The Busted Homes Behind a Big Bet

Download 2010-4-22 Underlying Goldman Deal, a Different Set of Risk-Takers – WSJ.com

The government's civil-fraud allegation against Goldman Sachs Group Inc. centers on a deal the firm crafted so that hedge-fund king John Paulson could bet on a collapse in U.S. housing prices.

It was a dizzyingly complex transaction, involving 90 bonds and a 65-page deal sheet. But it all boiled down to whether people like Stella Onyeukwu, Gheorghe Bledea and Jack Booket could pay their mortgages.

They couldn't, and Mr. Paulson made $1 billion as a result.

Mr. Booket, a 44-year-old heating and air-conditioning repairman, owed $300,000 on his three-bedroom home in Aberdeen Township. His house was one of thousands that wound up in a pool of mortgages that were referenced in the so-called collateralized debt obligation, or CDO, which Goldman created for Mr. Paulson. The hedge-fund manager invested heavily in a form of insurance that could yield huge gains if the borrowers grew unable to pay.

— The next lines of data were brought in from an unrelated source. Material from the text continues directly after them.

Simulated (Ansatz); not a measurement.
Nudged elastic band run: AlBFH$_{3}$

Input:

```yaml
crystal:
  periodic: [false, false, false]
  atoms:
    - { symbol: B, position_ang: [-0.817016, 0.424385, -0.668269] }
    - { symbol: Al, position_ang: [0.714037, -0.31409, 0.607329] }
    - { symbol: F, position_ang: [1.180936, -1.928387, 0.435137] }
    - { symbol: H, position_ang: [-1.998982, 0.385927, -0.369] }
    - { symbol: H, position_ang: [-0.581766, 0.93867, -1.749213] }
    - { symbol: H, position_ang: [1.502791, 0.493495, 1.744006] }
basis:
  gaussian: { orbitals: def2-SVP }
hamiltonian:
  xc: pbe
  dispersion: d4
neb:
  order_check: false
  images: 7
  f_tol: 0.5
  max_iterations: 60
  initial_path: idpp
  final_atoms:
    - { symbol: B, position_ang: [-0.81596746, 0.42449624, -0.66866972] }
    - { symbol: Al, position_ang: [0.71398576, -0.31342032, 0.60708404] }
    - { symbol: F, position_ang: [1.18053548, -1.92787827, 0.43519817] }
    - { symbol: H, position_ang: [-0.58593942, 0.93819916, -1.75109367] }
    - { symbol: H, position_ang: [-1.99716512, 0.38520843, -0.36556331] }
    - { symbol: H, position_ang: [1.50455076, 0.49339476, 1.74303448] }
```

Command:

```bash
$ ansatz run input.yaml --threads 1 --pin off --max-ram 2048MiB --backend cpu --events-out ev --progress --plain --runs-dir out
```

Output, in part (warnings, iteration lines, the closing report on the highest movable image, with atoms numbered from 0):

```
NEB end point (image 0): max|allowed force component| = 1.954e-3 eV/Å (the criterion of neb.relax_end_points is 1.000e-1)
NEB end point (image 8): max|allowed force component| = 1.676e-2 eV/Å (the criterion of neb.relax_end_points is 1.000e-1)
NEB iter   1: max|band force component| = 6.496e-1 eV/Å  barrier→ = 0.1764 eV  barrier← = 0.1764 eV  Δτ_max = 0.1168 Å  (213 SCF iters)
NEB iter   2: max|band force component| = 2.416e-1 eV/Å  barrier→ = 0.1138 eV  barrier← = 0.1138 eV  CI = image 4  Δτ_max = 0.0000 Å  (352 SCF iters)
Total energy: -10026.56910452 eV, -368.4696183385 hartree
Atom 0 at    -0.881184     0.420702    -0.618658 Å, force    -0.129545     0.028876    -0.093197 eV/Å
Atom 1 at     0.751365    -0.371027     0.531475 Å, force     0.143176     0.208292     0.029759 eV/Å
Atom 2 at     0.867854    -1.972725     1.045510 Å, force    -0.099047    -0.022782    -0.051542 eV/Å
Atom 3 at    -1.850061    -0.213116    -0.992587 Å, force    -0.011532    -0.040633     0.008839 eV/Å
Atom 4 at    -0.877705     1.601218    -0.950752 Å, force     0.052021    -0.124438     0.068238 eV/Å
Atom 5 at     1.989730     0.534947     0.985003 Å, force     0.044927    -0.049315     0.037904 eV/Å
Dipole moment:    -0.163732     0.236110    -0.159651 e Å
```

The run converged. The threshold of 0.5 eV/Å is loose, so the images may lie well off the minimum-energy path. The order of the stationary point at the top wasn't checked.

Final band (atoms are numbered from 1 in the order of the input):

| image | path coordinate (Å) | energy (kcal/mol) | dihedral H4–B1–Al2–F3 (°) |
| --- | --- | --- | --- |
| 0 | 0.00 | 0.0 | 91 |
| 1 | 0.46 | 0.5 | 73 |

In 2006, Mr. Booket got hit by a car while riding a motorcycle from a late-night party, was unable to find much work and couldn't pay the bank. In October 2008, he lost the house to foreclosure and plans to move out by next week. He says he bears no grudge against Mr. Paulson and Goldman.

"The man came up with a scheme to get rich, and he did it," says Mr. Booket, who had refinanced his mortgage just months before the accident. "So more power to him."

More than half of the 500,000 mortgages from 48 states contained in the Goldman deal—known as Abacus 2007-AC1—are now in default or foreclosed.